EDIT: Forgot to say thanks!
how rude.
So, the $domaininfo string contains your domain?
What you probably need is the m parameter at the end of your regular expression. This treats your string as a multilined string (which is what it is). Then, you can match on the \n character. This works for me:
my $domaininfo =<<DATA;
Name servers:
ns.mistral.co.uk 195.184.229.229
DATA
$domaininfo =~ m/Name servers:\n(\S+)\s+(\S+)/m;
print "Server name = $1\n";
print "IP Address = $2\n";
Now, I can match the \n at the end of the Name servers: line and capture the name and IP address which is on the next line.

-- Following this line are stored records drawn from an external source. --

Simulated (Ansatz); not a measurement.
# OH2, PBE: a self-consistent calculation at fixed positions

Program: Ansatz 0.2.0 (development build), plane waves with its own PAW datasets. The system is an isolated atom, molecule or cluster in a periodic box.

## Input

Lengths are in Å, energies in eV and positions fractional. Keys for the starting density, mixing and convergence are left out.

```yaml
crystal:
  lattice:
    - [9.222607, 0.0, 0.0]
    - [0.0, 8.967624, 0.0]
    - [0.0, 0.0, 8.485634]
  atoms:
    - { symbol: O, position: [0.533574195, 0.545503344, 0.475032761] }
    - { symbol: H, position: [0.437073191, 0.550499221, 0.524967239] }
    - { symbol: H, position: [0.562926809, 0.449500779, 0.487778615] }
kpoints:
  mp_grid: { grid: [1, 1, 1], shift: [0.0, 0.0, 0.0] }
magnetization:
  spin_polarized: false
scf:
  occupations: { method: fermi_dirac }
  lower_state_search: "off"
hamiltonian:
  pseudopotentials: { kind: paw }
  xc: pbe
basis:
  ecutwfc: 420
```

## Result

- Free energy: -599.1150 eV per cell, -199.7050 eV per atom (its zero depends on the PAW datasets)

This might have to be munged a bit to get it to work in your situation.
This is half a question and perhaps half an answer (the question's in here as I am not yet allowed to write comments...). Okay, here we go:
Name servers:
ns.mistral.co.uk 195.184.229.229
Is this what an entry in the file you're parsing looks like? What will follow immediately afterwards - more domain names and IP addresses? And will there be blank lines in between?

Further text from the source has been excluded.